That came in 2015, when section 492.2(1) of the Criminal Code was amended to allows for the use of "transmission data recorders," under what's known as a TDR warrant, thereby replacing the old number recorder provision entirely. The new provision, however, maintained the same standard — "reasonable grounds to suspect" — to obtain a warrant.
There was little disagreement that the Criminal Code was out of date and needed updating, given the changing habits of Canadians who were making daily use of smartphones, text messaging, and email.
At committee, however, there were warnings that lawmakers may have failed to fully grasp just what that technology would be capable of.
At the time, the Canadian Bar Association recommended that the threshold for the transmission data recorders be raised to "reasonable grounds to believe." As Marian K. Brown, then representing the CBA at the House of Commons justice committee explained, "because transmission data may reveal private conduct."
Halifax-based lawyer David Fraser raised similar concerns, noting that "transmission data in the internet age is very different from transmission data in the traditional plain old telephone system."
A recent Alberta provincial court ruling shows precisely how those concerns may have been prescient.
The case turns around exactly how police obtained the phone numbers and identities of two men suspected of running a drug ring in Calgary.

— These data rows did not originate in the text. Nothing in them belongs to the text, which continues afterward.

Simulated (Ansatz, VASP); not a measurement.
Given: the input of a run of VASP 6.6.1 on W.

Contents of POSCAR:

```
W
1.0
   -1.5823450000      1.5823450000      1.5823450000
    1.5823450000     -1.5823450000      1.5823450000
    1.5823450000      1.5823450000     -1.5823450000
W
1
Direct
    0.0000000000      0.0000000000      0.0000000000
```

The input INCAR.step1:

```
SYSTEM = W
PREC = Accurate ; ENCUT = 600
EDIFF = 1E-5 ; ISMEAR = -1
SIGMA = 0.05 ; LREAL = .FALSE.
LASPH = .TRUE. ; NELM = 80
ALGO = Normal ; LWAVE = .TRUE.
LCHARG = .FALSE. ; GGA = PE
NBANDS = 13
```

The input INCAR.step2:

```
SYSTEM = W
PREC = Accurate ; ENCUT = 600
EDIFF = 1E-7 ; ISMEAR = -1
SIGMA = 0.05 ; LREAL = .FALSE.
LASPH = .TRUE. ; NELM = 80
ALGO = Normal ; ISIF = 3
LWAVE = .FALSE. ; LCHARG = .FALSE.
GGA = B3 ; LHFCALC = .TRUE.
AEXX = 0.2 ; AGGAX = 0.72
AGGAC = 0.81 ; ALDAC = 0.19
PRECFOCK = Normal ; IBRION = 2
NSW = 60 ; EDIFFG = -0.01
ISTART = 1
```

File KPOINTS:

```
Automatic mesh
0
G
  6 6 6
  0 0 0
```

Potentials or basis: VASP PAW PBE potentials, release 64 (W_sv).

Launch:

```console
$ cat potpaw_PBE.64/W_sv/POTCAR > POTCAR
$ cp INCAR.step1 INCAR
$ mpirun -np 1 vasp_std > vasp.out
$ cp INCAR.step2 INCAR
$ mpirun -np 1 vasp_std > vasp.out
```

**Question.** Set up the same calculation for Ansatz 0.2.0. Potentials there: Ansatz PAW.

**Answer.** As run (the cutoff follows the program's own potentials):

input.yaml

In 2017, investigators in Calgary were surveilling the suspected owner of a drug stash house. They got judicial authorizations to track him, tap his phone lines, and search the residence. But at one point, they observed the suspect using phones that weren't being picked up on their wiretaps. To remedy that, police deployed a cell-site simulator (sometimes called a mobile device identifier, IMSI-catcher, or by the brand name Stingray.) The investigators already had a TDR warrant to use the device.
Devices such as these are, at a minimum, capable of collecting and identifying code associated with all cell phones in a certain radius. Though the process of elimination, it can help cops pick a suspect's cellphone out of a crowd.
The Calgary cops identified the two mystery phones, which they subsequently tapped. That led to the identification of a new suspect in the case, who would later face a variety of drug and weapons charges.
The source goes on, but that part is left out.